Ask any seasoned home inspector about stuff that has gone wrong on an inspection, and they'll surely have a good horror story or two for you. I happened to be at an inspection last week when the unthinkable happened to one of my inspectors. She put a screw through a water line. Ouch, right? You've gotta be thinking "what the heck was your inspector doing putting a screw into a wall?" I can explain.

The setup

As I mentioned in a blog post from about six years ago, we always test bathtub overflows for leaks, provided the back sides of the overflows are accessible. Most bathtubs have an access panel behind the drain, and they're usually screwed into place. This home had too, with just a single screw holding the access panel cover in place. What was funny about this one was that the screw hadn't been driven all the way into the wall; it stuck out from the wall about an inch. You can probably guess why.
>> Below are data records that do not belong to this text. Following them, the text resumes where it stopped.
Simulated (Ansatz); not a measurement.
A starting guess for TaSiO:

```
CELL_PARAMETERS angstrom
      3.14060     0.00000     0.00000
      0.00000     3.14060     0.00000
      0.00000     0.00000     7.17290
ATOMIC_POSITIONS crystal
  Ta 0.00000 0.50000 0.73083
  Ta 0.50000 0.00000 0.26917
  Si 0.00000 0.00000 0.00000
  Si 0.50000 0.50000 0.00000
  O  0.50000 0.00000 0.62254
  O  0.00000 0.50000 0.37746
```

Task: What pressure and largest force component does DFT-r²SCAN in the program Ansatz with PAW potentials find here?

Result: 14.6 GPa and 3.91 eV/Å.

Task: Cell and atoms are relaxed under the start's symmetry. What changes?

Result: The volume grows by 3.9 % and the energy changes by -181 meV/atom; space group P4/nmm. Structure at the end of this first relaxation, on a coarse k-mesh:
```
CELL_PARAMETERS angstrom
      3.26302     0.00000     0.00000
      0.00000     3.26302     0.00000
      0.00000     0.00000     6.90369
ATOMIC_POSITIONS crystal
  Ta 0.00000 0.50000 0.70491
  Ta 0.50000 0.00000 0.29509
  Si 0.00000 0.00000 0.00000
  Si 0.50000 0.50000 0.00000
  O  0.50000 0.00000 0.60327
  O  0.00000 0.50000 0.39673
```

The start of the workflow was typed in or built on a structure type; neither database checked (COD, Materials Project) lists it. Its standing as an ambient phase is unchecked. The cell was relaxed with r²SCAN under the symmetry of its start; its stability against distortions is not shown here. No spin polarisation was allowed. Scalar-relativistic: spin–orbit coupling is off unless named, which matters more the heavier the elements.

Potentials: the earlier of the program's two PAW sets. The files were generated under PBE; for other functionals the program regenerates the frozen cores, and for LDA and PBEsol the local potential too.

Access panel with screw protruding

After Tessa had dutifully filled the bathtub with water and checked the overflow for leaks, she used her Milwaukee M12 impact driver to screw the access panel back into place, and did the same thing that any other unsuspecting home inspector would have done; she drove the screw right through the water line.

Screw hole in water line

Our client was nearby when this happened and he immediately jumped into action, running downstairs and shutting the water off to the house. Not too much got wet, but it was still enough to stain the corner of the living room ceiling below.

Stains at ceiling

I happened to be at the home when this happened, so I ran over to the nearest home improvement store to pick up the needed tools to get the water line repaired. God bless whoever invented push-fit fittings. I love those things. Everyone calls them SharkBite® fittings, but that's just one brand.

I had to enlarge the access hole in the wall to gain access to the damaged water line, but the access panel cover was still large enough to completely cover the hole. We lucked out there.

What now?

We put a fan on the closet opening to help dry out the remaining wet stuff. We also hired a plumber to go out and bless my repairs, as well as a painter to take care of the ceiling. Whenever we make some kind of mistake like this, we try to learn from it and not make the same mistake again. I guess the take away is that if there is a screw that isn't fully embedded, don't fully embed it. Also, never make a new screw hole. You don't know what might be inside the wall.

For any home inspectors reading this, do you have a good horror story to share?